As usual we have few clues as to what this set is meant to represent, merely the name of 'Swiss Mercenaries' and the legend 'Burgundian Wars'. From the Swiss point of view the Burgundian Wars were the campaigns of the 1470s to stop the expansion of Burgundy under Duke Charles the Bold, so obviously the Swiss were fighting for their own cantons (i.e. the Swiss Federation) and were in no sense mercenaries. However as with other parts of Europe Swiss mercenaries were to be found in many armies, including those of Burgundy, and in any event there was no specifically Swiss-style costume, so we will treat these figures as foot soldiers of the 15th century.
LW have provided quite a broad range of figures and styles, with everything from well armoured knights to men wearing nothing more than a jacket and hose. There was nothing like a uniform at this period, although some small units did have some uniformity if they were kitted centrally, but the bulk of the infantry was expected to supply it's own clothing and weapons, and this was particularly true of mercenaries. All the clothing and armour is appropriate for the 15th century, although some are better suited to the end of that period. Those with handguns are lightly clothed while the pikemen have much body armour, which is fine.
The poses, in common with most LW output, are very flat, although the intention seems to have been good. The three pikemen have empty hands for their pike, but no pike or other weapon is included in the set. In any case, two of these figures do not have hands that line up such that a pike would fit into them. The large horn is a famous feature of the Swiss, used unsubtly simply to make a lot of noise and sound the charge. The flag bearer is holding a flag on a short staff, and the recent trend towards showing more downed men continues with a well executed example here.
Many of the men carry halberds, a weapon much associated with the Swiss, as was the pike which was later used with such effect. The two hand gunners are an important element of this set, but we were surprised to find no crossbowmen. Still it is the weapons that give this set its Swiss flavour, although of course such weapons were used in all armies of the time.

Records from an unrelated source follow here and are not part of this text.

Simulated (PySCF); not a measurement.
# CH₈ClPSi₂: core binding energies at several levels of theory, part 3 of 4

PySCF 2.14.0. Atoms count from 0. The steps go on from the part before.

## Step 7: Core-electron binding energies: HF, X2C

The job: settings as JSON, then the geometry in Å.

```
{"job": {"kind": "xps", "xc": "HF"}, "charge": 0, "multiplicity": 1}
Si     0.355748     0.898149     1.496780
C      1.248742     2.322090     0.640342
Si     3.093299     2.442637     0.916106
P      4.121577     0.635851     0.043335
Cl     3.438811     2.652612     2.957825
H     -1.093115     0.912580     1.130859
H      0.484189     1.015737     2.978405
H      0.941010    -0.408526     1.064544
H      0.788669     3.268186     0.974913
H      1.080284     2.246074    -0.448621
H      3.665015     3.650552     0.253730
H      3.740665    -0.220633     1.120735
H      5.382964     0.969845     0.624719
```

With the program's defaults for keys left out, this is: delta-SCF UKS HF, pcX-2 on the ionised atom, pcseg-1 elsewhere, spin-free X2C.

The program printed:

As can be seen in the pictures, this is not a particularly attractive set. As we have said, the poses are flat, and that largely applies to the finer points too. Detail is often there but is not sharp or clear, and in some cases it is missing completely (for example one of the handguns is just a straight, featureless rod). There are some tabs of flash to remove but generally flash is pretty minimal.
At this period the Swiss were very innovative in their tactics, and they enjoyed a good reputation as mercenaries. The broad nature of this set means there are not the poses to really do the Swiss formations justice, but these figures can have many other uses in European warfare at this time. A less than pleasing sculpting job lets down what is otherwise a very reasonable set.